Governor Butler, of Massachusetts, is the sensational Governor of these times. He turned his attention from the duties of his office long enough, recently, to remark that, “For thirty years both political parties have looked for their presidential candidates to four pivotal states—New York, Illinois, Pennsylvania, and Ohio.” He thinks this explains Mr. Blaine’s failure to receive the nomination—he was from Maine; Mr. Hendricks is from Indiana. And then he goes on to give this as a reason why some men who aspire to the place will not reach it. As with a judge, Governor Butler’s conclusion may be right, but his reasons are not satisfactory. Our whole political system needs reconstructing, if his theory about electing presidents be true.
Many years ago a quaint old divine named Dr. Richards preached in Hanover, N. H. At a conference of ministers once held in that town each clergyman was called upon to give some of his more remarkable experiences. When Dr. Richards’s turn came he said that he had no experiences to give. “But,” said one, “you must have had a difficult congregation to preach to, composed as it is of the villagers, the faculty of Dartmouth College, and the students.” “Well,” said the doctor, “the fact is the villagers don’t know enough to make me afraid of them; as for the faculty, I know more than all of them; and in regard to the students, I don’t care a copper for any of them.”
One life, fertile in resources, consecrated to a good cause, may be a giant in the earth. Read this: “The Rev. William Taylor says, ‘I have sent to India, from America, within about six and a half years, fifty missionaries—thirty-six men and fourteen women. Besides these missionary workers, we have fifty-seven local preachers, of Indian birth, who support themselves, and preach almost daily in the churches and in the bazars. All these are backed up by over 2,040 lay members, who are workers also, and who pay the running expenses of the whole movement.’”
We complete the “Required Readings” for the C. L. S. C. for 1882-’83 in this number of The Chautauquan.
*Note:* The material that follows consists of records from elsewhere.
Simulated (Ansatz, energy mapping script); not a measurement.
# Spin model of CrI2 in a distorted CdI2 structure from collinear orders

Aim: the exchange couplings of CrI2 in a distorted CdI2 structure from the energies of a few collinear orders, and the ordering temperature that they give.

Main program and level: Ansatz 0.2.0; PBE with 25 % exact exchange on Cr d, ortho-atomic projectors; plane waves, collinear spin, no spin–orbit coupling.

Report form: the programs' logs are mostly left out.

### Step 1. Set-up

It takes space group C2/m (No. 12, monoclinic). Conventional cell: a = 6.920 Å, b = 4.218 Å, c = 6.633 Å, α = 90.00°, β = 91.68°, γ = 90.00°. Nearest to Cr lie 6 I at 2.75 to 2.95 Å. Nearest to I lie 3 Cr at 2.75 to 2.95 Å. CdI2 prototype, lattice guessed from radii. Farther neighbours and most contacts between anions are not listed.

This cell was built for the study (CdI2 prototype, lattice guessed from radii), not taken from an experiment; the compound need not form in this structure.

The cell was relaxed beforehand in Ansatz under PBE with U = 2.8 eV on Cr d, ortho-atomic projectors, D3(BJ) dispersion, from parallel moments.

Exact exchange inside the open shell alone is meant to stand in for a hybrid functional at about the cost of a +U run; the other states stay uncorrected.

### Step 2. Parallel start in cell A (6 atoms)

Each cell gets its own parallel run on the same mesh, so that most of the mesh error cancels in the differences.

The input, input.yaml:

At the recent celebration of the one hundred and fifteenth anniversary of the Chamber of Commerce in New York, Rev. Dr. J. P. Newman replied to the toast “Commerce.” He referred to the present commercial relations between the United States and Mexico as a step toward the brotherhood of the races and the unification of the nations of the earth. He hailed the chamber of commerce as the new John the Baptist, inaugurating a wise commercial era and a higher morality. He hoped there would be more Christian merchants like Peter Cooper and Governor Morgan, and William E. Dodge. He said that American petroleum now lights up the Garden of Eden, the Acropolis, Jerusalem, and the Bosphorus, and that America is the light of the world.